"I looked at him and I thought, 'I know who you are,''" says the stunning and articulate Robyn Stecher, Executive Vice-President of the bi-coastal talent agency, Don Buchwald & Associates, and author of a new book, There's Something About Daniel (The Write Place, 2010). The book contains a series of engaging, alternately funny and moving stories of raising her neurologically impaired "complex" (her preferred word) son.
Stecher relays one of the stories from her book, of when Daniel was around 4 years old, and he had to step across a series of blocks laid out by the teacher and meant to resemble the Great Wall of China. Watching him struggle, stumble, fall down, and pick himself back up again repeatedly with great determination, Stecher realized, "Now I know who you are. And I can take you to wherever I think you can go. Parents have to, in some ways, design their children. They have to create the opportunity for possibility to occur," Stecher shares from the comfort of her living room couch on the Upper East Side, while Daniel, now 18 years old, watches a baseball game in the other room, offers me water, and checks up on us periodically.

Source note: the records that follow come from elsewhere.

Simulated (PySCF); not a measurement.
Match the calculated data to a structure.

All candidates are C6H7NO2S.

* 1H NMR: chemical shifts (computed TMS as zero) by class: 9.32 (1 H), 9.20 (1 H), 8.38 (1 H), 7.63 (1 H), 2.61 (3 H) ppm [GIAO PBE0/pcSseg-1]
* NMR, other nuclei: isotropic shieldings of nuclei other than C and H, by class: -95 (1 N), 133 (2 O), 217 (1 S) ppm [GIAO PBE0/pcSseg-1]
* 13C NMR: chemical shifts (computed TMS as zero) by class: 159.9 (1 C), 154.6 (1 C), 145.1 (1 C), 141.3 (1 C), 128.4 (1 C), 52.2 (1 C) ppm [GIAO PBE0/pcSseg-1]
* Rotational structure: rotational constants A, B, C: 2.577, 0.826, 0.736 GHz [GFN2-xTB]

"Parents have to create a runway for these kids to go on. Often times they get this imprint in their head -- you're supposed to fit into this box. I use the analogy of plants in a garden. I always say if you are a fern, you cannot survive in a desert. If you are a cactus, you cannot survive in a humid greenhouse. You must look at that individual, (and every kid will be so different), and find the means to motivate, to inspire, and to bring out whoever they can be," Stecher outlines effortlessly, her calm demeanor belying the challenges she has met in her life.
Preparing for a benefit being held this Friday, June 18th at Joe's Pub in New York City to celebrate the book launch and raise money for her son's school, The Lowell School, Stecher discusses her impetus to start writing a few years ago. "I thought, 'I am fully baked now.' I've been through marriage, childbirth, raising a special needs child, rebuilding my career, divorce, living on my own -- things women don't do."
When she left her crumbling marriage 10 years ago with no child support, she had to find an apartment for herself and Daniel and rebuild her career, as she had been out of the work force for many years caring for her son. Stecher muses, "An entrepreneur by nature is someone who will take on very, very high risk, and not be terrified of it. They actually live in their faith and not their fear. I was looking for a place to live (driving around with a friend), and all of a sudden she looks at me and says, 'This is a house of cards. This thing can crumble at any second. Are you sure this is what you want to do?' I looked back at her and said, 'I don't have a choice and I don't want to see it that way. It's not going to crumble. I'll figure out how to cement the foundation of it.'"
From the outside looking in, it appears Stecher corners the market on the mortar she created to build her foundation. "The fortunate thing with Daniel is his sociability and how remarkable it is. I think it comes from his self-confidence. With everything he has going on -- (he's now down to a mere 8 doctors a year - neurologist, psychologist, ophthalmologist, orthopedist, and more) -- he could have been lacking tremendously in self-confidence. He may never have run for student office, but he did it time and time again. He may never have gone to the prom alone, but he managed to figure out that that was an okay thing to do. He takes himself out to dinner, goes to movies by himself. These are things I never learned how to do!" Stecher laughs.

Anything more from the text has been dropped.